Appending new lines to multiple files

1

I'm trying to append new lines to multiple files with the following command:

find -name *.ovpn -exec sh echo "line to append" >> {} \;

before doing this, I ran a different command to make sure it would work the way I expected:

find -name *.ovpn -exec sh echo "hello" \;

but all this does is print out "sh: 0: Can't open echo" for every file found.

The Mungler

Posted 2018-06-02T02:51:02.043

Reputation: 11

Answers

5

There are few issues.

>> in your first command will be interpreted by your current shell as a redirection to a file literally named {}, unless it's quoted.

*.ovpn may be expanded by shell globbing before find ever runs. This will happen if you have at least one object in the current directory that matches the pattern. You do want to quote this. Compare this question.

You get Can't open echo because indeed you're telling sh to open echo. To execute a command you need sh -c.

find without specifying the path is not portable (compare this question). While you may get away with this, I mention the issue to make the answer more useful for other users.

This is the improved version of your first command that kinda works (don't run it, keep reading):

find . -name '*.ovpn' -exec sh -c 'echo "line to append" >> "{}"' \;

Notice I had to double quote {} inside single quotes. These double quotes are "seen" by the sh and make filenames with spaces etc. work as redirection targets. Without quotes you may end up with like echo "line to append" >> foo bar.ovpn which is equivalent to echo "line to append" bar.ovpn >> foo. Quoting makes it echo "line to append" >> "foo bar.ovpn" instead.

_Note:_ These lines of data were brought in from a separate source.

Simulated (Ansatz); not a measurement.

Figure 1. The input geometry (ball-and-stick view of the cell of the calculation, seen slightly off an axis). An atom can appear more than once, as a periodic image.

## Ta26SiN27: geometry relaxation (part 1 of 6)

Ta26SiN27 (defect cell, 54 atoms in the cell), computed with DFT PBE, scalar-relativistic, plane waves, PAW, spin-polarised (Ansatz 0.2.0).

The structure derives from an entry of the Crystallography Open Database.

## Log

Unfortunately filenames containing " will break this syntax.

The right way to pass {} to sh is not to include it in the command string but to pass its content as a separate argument:

find . -name '*.ovpn' -exec sh -c 'echo "line to append" >> "$0"' {} \;

$0 inside the command string expands to the firsts argument our sh gets after -c '…'. Now even " in filename won't break the syntax.

Usually (like in a script) to refer to the first argument you use $1. This is the reason some users would rather use a dummy argument to be $0, like this:

find . -name '*.ovpn' -exec sh -c 'echo "line to append" >> "$1"' dummy {} \;

If it was a script, $0 would expand to its name. That's why it's not uncommon to see this dummy actually being sh (or bash, if one calls bash -c … etc.):

find . -name '*.ovpn' -exec sh -c 'echo "line to append" >> "$1"' sh {} \;

But wait! find calls a separate sh for every single file. I don't expect you to have thousands .ovpn files, but in general you might want to process many files without spawning unnecessary processes. We can optimize the approach with tee -a that can write to multiple files as a single process:

find . -name '*.ovpn' -exec sh -c 'echo "line to append" | tee -a "$@" >/dev/null' sh {} +

Notice {} +, this passes multiple paths at once. Inside the command executed by sh -c we retrieve them with "$@", which expands to "$1" "$2" "$3" …. In this case a dummy argument that populates (unused) $0 is a must.

In general there is also this issue: Why is printf better than echo? However in this case you're using echo without options and the string it gets is static, so it should be fine.